The juice you make will not be pasteurized, so it will have a limited shelf life.  You might consider freezing it or cooking it into apple juice to preserve it for later. Cider is for personal use only and may not be sold commercially.

The Process

Cleaning Apples
We will provide facilities where you can rinse your apples, but the apples you bring should be intact with no breaks in the skin or rot.

Grinding Apples
Children ages 10 and older can participate, younger children need to be supervised at all times. 

Pressing Apples
Our bladder press uses water power to make the cider, about three times as much cider as a hand press can make (and no turning!)

Jugging Cider
The cider is bottled in sterile, food-grade jugs which freeze well. Jugs, caps and labels are supplied. Cider will be set on ice to stay cool.

Cleaning Up
All participants are expected to help with cleaning the equipment after use. 

Questions? Contact us at

What do I bring?
All you need to supply are the apples and coolers to bring the cider home. Please also bring a mask and a hat (for inside the cidery) Everything else is supplied by us.

How long will it take?
About 1.5 hours is needed to complete a pressing, which includes washing, grinding, pressing, jugging and helping to clean up the equipment.

When is the Cidery open?
September - October. You must make an appointment to visit to the Cidery. When you arrive, volunteers will teach you the process of making cider. There is a 4 pressing limit per group.

How much does it cost?
$15.00 per pressing, which pays for the jugs, lids, and stickers.
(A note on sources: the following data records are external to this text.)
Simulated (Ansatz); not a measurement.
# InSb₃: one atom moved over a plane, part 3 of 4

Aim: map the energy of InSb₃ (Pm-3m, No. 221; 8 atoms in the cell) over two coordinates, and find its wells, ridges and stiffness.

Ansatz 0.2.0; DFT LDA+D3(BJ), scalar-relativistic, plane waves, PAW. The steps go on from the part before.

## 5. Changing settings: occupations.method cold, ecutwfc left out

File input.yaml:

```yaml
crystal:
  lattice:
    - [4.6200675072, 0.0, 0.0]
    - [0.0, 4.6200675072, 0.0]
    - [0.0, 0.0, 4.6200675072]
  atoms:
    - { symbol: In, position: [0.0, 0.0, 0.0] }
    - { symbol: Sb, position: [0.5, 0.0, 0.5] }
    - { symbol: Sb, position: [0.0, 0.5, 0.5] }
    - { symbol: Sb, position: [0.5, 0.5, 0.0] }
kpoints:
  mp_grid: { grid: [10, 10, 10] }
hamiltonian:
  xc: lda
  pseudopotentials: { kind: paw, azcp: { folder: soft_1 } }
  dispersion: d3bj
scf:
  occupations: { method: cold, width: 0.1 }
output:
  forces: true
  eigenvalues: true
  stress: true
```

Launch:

Where is the Cidery located?

Sullivan County Complex on County Farm Rd. in Unity, NH. 


From Claremont:

Take Chestnut St (2nd NH Turnpike) toward Unity, about 4.8 miles. At the Sullivan County Complex sign, continue straight onto County Farm Rd.  Just after the cemetery turn right onto a gravel road.  The blue building on the right houses the Cidery.

From Lempster and Route 10:

Take 2nd NH Turnpike toward Claremont 10.1 miles. At the Sullivan County Complex sign, take a left onto County Farm Rd. Just after the cemetery turn right onto a gravel road. The blue building on the right houses the Cidery.